Around the same time, I also did a bit of programming in DCL, which is a rather odd language. These days, I'd describe it as what you'd get if you took a shell like bash but with a Fortran-like syntax and grafted on a decent chunk of Perl's standard library set.

I moved on to QuickBASIC in about 1986, 1987, and wrote the first programs that I'd really call full programs in it (a program to control a Citizen 120D printer, and a little arcade game). I stuck with QuickBASIC for a good many years until college. It's actually a fairly nice language, although it suffers badly from the lack of real procedures with private variables and therefore is only semi-suited for real structured programming.

I played around a little bit with x86 assembly language, enough to write a simple bubble sort and some other similar things, but I don't remember any of it. I also played around with C enough to understand the basic concepts, but not enough to switch to it.

College

In 1990 and 1991, I got a crash course in a bunch of languages, taking one-semester courses in Fortran, COBOL, x86 assembly language, and Pascal. Fortran is interesting but not particularly useful to me. COBOL was rather fascinating, and to this day I still really like the language, even though the syntax is very ugly. It makes some tasks, like report generation, remarkably easy, and it's maligned much more than it deserves.

The most useful thing gained from learning x86 assembly language was really understanding pointers and exactly how they worked.

Pascal stuck, of all those languages. In particular, Turbo Pascal, which has pointers and therefore is a lot more C-like than some of the Pascals. For the next few years, I did all my major programming and wrote several more applications in Turbo Pascal, and even played some with Borland Object Pascal writing full-blown Windows applications (with icons and resources and whatnot) for Windows 3.1. It was fun at the time, and I'm not particularly interested in ever going back to that.

In 1993, I was exposed to Standard ML (the New Jersey implementation), which was absolutely fascinating as a complete departure from anything I'd ever done before. Unfortunately, I never got a chance to do anything real in the language, just implement a few abstract data structures like trees, but I did at least get exposed to the concept of pattern matching (for those not familiar with functional programming languages, pattern matching in this context is completely unrelated to regular expressions). At the same time, I also got quick crash courses in Ada, C, C++, and some OO variety of Lisp (not that we ever used the OO parts).

C was trivial to pick up after Turbo Pascal, and since everything I used was UNIX, Turbo Pascal didn't exist on UNIX, and everything was written in C, I started writing C and pretty much never looked back. Some school projects used a bit of C++, but except for a complete nightmare project using Symantec C++ on the Macintosh in 1995 (never, never, never again), none of them really made any significant use of object orientation.

I was slow to adopt the object-oriented mindset, but at this point I'm mostly a convert. I still write small programs in a straightforward imperative model, but I use object-oriented structure for anything large. Ironically, most of my large-scale object-oriented programming has been in C, which is surprisingly capable as an object-oriented language even though the language doesn't have a lot of direct support for it.

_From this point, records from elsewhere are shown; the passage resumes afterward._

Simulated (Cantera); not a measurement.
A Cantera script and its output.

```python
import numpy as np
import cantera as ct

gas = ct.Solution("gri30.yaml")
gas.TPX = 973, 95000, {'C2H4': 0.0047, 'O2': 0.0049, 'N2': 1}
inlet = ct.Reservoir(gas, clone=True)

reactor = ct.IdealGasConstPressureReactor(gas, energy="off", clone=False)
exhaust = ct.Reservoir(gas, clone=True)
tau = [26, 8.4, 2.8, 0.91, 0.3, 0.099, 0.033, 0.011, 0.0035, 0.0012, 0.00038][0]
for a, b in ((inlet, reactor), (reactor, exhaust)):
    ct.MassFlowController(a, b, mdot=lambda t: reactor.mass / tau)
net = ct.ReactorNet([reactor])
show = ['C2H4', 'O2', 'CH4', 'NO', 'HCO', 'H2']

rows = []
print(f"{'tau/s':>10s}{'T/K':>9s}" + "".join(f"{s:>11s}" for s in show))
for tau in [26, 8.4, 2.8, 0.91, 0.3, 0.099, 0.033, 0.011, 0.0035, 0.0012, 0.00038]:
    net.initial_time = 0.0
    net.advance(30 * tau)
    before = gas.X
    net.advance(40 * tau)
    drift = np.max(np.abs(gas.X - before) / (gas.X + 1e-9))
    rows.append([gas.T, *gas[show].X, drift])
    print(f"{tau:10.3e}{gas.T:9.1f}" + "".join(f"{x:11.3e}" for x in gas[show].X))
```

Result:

In late 1993, 1994, and 1995, I also learned TinyMUSH programming, which is an interesting and different perspective, being entirely event-driven and object-oriented in a more fundamental and grounded way. All the code exists as elements attached to objects and can define additional commands for anyone in the vicinity of that object that, when entered by a user, trigger the execution of the code. I still have some formatted TinyMUSH code I wrote (along with the Perl script that strips the formatting and turns it into something suitable for upload via TinyFugue /quote) that I should put up on these pages sometime as a curiousity.

I learned lex and yacc in 1994, re-learned lex and yacc after I graduated and was writing a system log rotation program and wanted a configuration file, and learned to hate lex and yacc while working on maintaining INN. yacc in particular drops a bunch of global cruft into your program and requires that I relearn its entire syntax each time I want to use it since it won't stick in my head. (Admittedly, for a complex syntax, it's a lot nicer than trying to write an unstructured parser with error recovery by hand. And I never really did understand parser construction well, although I also haven't tried hard to learn it.)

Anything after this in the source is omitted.